Three stories with very different themes, all united by starring Jack Harkness. Whereas the previous volume concentrated on his life before he joined Torchwood, here only one is set during that period, although none of the other characters from the show are present.

Piece of Mind – The first story is a comedy that sees Jack pretending to be the Sixth Doctor in order to try and save a planet from invasion by killer robots. Much of the initial humour comes from Barrowman's imitation of Colin Baker but that would hardly sustain the whole story and, fortunately, it doesn't need to. Instead, we get Jack's very different approach to solving the sort of problem that's a better fit for Doctor Who than it would be for Torchwood, giving us a ‘Doctor' who uses guns and sexual seduction to achieve his ends. It's perhaps more lightly amusing than laugh-out-loud funny, but it is a nice twist on the format, with the comedy counterbalanced with the subplot about a fangirl whose adoration and trust of the Doctor ends up putting her in peril. And there are some fun bits of banter between Six and Jack. 4 stars.

What Have I Done? – In a total contrast to the opening episode, the second one is set during the Gallipoli Campaign in World War I, showing us a different battlefront than we usually see, at least in British stories. It's almost entirely a two-hander, with Jack rescuing an injured Ottoman deserter and becoming trapped in No Man's Land as they attempt to make it to safety. There is a science fiction twist beyond Jack's immortality, but most of the story concerns the relationship between two characters on the opposite sides of a war that neither of them wants to be a part of. If the dark secret that the soldier is hiding is a little easy to guess, it's otherwise a strong story with a solid emotional core. 4.5 stars.
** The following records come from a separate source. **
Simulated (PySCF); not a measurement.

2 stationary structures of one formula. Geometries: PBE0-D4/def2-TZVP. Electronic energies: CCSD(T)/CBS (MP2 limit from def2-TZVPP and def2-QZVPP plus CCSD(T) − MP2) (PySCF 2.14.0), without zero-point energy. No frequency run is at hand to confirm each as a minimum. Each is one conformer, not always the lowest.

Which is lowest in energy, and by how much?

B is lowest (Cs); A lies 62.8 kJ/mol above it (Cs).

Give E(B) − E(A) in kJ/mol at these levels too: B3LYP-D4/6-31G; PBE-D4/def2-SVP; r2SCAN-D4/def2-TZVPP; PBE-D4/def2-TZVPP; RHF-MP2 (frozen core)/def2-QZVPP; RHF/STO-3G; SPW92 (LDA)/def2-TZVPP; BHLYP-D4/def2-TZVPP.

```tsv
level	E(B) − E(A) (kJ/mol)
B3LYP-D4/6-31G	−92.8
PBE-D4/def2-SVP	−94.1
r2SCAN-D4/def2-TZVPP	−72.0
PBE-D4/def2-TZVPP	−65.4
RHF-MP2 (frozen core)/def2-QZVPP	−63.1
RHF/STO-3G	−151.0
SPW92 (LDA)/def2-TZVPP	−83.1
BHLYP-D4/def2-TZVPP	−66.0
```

Driving Miss Wells – The final story is essentially a regular Torchwood story, little different from those in the monthly audio series, which typically only feature one or two of the regular characters anyway. This is slightly unusual in that it's told from the point of view of a newsreader who has come to doubt the existence of aliens but now finds herself embroiled in what certainly looks like an alien conspiracy of some kind. This leaves less room for Jack, who is evidently trying to work out whether she has genuinely stumbled across something but spends at least as much time flirting with random men and seemingly not getting much done. Instead, it's the newsreader who drives the story and whose responses to the situation rapidly escalate and raise the question of whether she is an unreliable narrator. Compared with the first two stories, there's nothing much unusual about it, but it works as what it is. 4 stars.